When workers planned production: the Lucas Aerospace plan
The south east region of the TUC recently showed a film about the Lucas Aerospace shop stewards’ committee who, 35 years ago, produced a plan to make socially useful products instead of the weapons of mass destruction they made for their employer.
The Lucas shop stewards were facing mass redundancies and plant closures. But part of their campaign against the job cuts was an imaginative plan for socially useful products which they could use their skills to design and make. Their ideas and approach inspired many workers at the time.
The film was produced 35 years ago by the independent television company ATV.
Bill Mullins, an ex-senior shop steward at Rover Solihull, reviewed it for the Socialist.
About 200 people attended the showing and the film was followed by a question and answer session with a panel of trade unionists including an ex-convenor of Ford Dagenham and Hilary Wainwright, author of The Lucas Plan, first published in 1981.
The film was produced for a mass TV audience but in general it treated the subject with the seriousness that it deserved.
It showed the shop stewards debating among themselves about their plans to produce a range of products – from kidney dialysis machines to a rail/road vehicle that they designed in collaboration with a neighbouring polytechnic.
It also tried to show the reaction of the Lucas bosses but they refused to be filmed. Instead we heard a sound recording from the managing director, squirming as he tried to claim that that the shop stewards’ plan was a non-runner.
Even now, after all this time, you can hear our ‘betters’ in the tone of his voice. He says “but there is no alternative” to producing what we do, ie fighter plane parts and rockets for the military.
Ahead of their time
Some of the shop stewards’ ideas were far ahead of their time. For example their ideas for a hybrid car which ran on electricity as well as petrol.
The stewards’ socially useful alternative products were not something thought up overnight. They were the result of four years of discussion with their members in the 13 plants that made up the Lucas Aerospace combine committee.
The film showed meetings in Burnley, Birmingham, Wolverhampton and Willesden in London. It also showed other battles against redundancies, with a meeting organised by the Liverpool trades council in 1978 against the closure of the Triumph factory in Merseyside.
What stood out to me watching the film was the efforts that the shop stewards made in trying to get support for their ideas.
They met with Labour politicians and trade union officials but you could see that they did not get very far.
They got a frosty reception from Ken Gill, who later became general secretary of the trade union TASS [now part of Unite].
Maybe this was because Ken was a hard line Stalinist, while the chair of the combine committee, Mike Cooley, was a Maoist who had split from the Communist Party of Great Britain.

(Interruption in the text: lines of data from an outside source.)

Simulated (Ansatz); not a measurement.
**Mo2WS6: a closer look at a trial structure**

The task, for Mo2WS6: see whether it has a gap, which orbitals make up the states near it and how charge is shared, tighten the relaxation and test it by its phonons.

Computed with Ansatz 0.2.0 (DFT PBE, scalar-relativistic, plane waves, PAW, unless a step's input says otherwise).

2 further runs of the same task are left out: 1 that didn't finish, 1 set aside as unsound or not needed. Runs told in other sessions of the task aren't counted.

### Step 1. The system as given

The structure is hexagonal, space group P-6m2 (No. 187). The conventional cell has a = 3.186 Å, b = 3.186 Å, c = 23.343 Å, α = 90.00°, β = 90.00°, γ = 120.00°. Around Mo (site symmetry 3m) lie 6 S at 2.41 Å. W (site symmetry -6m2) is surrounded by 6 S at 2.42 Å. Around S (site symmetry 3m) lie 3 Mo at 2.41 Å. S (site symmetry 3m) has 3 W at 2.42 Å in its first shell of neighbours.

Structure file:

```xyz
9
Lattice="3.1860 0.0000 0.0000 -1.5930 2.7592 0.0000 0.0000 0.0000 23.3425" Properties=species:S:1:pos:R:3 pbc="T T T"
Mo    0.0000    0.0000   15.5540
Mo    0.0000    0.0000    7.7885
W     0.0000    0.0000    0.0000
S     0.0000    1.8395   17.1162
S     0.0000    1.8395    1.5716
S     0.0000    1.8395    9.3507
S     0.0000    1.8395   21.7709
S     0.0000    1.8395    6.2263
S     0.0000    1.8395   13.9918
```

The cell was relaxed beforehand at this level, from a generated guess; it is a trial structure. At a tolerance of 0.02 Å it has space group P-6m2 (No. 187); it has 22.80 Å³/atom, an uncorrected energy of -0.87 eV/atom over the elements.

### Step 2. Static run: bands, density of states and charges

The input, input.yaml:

The stewards commented that the union officialdom demanded that they go through the official machinery ie the confederation of shipbuilding and engineering unions. To do this, the stewards said, would have meant their project was dead in the water from the beginning!
In the film the shop stewards explain how, at meetings with Labour government minsters, they were given the run-around and fobbed off to the ministers’ underlings.
It should be said the first minister they met was Tony Benn and they received his support, but it was not long before he was replaced by Eric Varley, a right winger.
Benn had said that he did not have the political authority to force Lucas to listen to the shop stewards but would do his best.
In the discussion after the screening I asked if the combine had called for Lucas Aerospace to be nationalised.
I explained that this is what we did in British Leyland (BL) at about the same time. We called for BL to be put under public ownership with workers’ control and management.
Hilary Wainwright, who had called the Lucas plan a “new kind of trade unionism”, said that nationalisation was not enough and “hadn’t worked”.
The ex-Dagenham convenor disagreed, especially after a member of the audience said that you needed capitalists to invest in the first place. “Tell the National Union of Mineworkers that nationalisation didn’t work, look at the health and safety of miners before and after nationalisation” he said to applause.
My personal view was that the Lucas combine did not put enough emphasis on the political question of who owns and controls Lucas Aerospace.
If they had, then the necessity of the nationalisation of the whole Lucas combine under workers’ control would have been seen.
This would have included, not just the aerospace arm, but also the motor component arm as part of a programme of nationalisation of the whole motor industry.
This was something we demanded at the time of the BL crisis. The Militant pamphlet produced at around this time said it all: “no to subsidisation, yes to nationalisation of BL”.
The Lucas workers’ ideas resonate even more today – as was seen at the time of the Vestas factory closure on the Isle of Wight a couple of years ago.
There the workers made green and socially useful products, wind turbine blades. But the factory was still closed by the company.
The Socialist Party called then for the nationalisation of the company as part of a ‘green fuel’ industry run under workers’ control and management.
The old saying still goes: “You can’t control what you don’t own and you can’t own without nationalisation”.